Holyrood’s increasing power is starting to have a real impact


In February the Scottish Budget was approved, bringing about major changes to the country’s income tax rates and bands, as well as full relief on Stamp Duty up to £175,000. In policymaking terms, the Scottish Government is now a force to be reckoned with and given there are over 300,000 self-employed people in Scotland, we cannot afford to ignore this shift.

Scotland has long been a powerhouse of self-employment with many IPSE members traditionally working in the finance industry or the oil and gas sectors in Edinburgh. But now, with a world-leading video games sector and the emergence of app-based working, freelancing has become pivotal to its economy.  

The Scottish Government wants to get to grips with this shifting labour market, and has set up a Labour Market Strategy Group to do just that. IPSE Director Gary Sharp was invited to sit on the group and believes it will have a positive effect: “It’s great to be able to speak directly to the Minister responsible for employment policy and explain the challenges the self-employed face."  

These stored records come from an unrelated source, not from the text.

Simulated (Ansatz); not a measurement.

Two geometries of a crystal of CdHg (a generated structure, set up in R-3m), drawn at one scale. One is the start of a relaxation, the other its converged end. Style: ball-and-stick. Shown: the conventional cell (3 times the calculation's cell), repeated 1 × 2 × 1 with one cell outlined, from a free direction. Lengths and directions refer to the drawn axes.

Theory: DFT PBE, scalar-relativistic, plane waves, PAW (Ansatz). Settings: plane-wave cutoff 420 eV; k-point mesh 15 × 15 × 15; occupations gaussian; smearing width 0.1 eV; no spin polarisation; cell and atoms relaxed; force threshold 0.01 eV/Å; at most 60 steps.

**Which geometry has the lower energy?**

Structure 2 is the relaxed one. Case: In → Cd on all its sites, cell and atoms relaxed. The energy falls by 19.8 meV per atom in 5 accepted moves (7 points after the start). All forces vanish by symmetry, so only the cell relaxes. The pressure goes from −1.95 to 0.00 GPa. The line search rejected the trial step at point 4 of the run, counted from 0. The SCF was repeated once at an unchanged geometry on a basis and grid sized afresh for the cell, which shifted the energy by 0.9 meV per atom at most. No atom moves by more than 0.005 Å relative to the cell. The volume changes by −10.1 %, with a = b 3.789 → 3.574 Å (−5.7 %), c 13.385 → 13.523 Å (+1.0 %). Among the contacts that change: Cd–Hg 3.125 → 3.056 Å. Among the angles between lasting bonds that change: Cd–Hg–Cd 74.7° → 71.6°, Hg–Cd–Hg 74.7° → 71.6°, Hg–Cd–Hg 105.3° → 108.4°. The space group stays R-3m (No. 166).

As well as Sharp, the group is comprised of a wide range of experts on the Scottish labour market; from academics and lawyers to trade union representatives. One area the group is particularly interested in is gathering better data on the self-employed: who they are, where they are based and what industries they are working in. The group has also been tasked with addressing future challenges, such as Brexit and technological change.

Sharp’s involvement in this group will ensure the voice of self-employment is heard. At IPSE we are also very interested in the tax-raising powers of the Scottish Government. As noted, they have the power to alter income tax rates and bands, but in future it would be unsurprising if this was expanded to include things like Corporation Tax and Dividend Tax rates.

This could ensure that the environment for independent professionals ends up markedly different in Scotland than the rest of the UK. Indeed, it is possible that the Scottish Government can seek to differentiate itself from Westminster by making a real pitch to the self-employed. Not only through a supportive tax regime, but also by prioritising training and upskilling for those working for themselves.

It could also push to have its own Small Business Commissioner, with real powers to hand down fines for clients who regularly pay late. IPSE will be meeting Ministers in Holyrood later this month, where we will make the case for this bold new vision for self-employment in Scotland.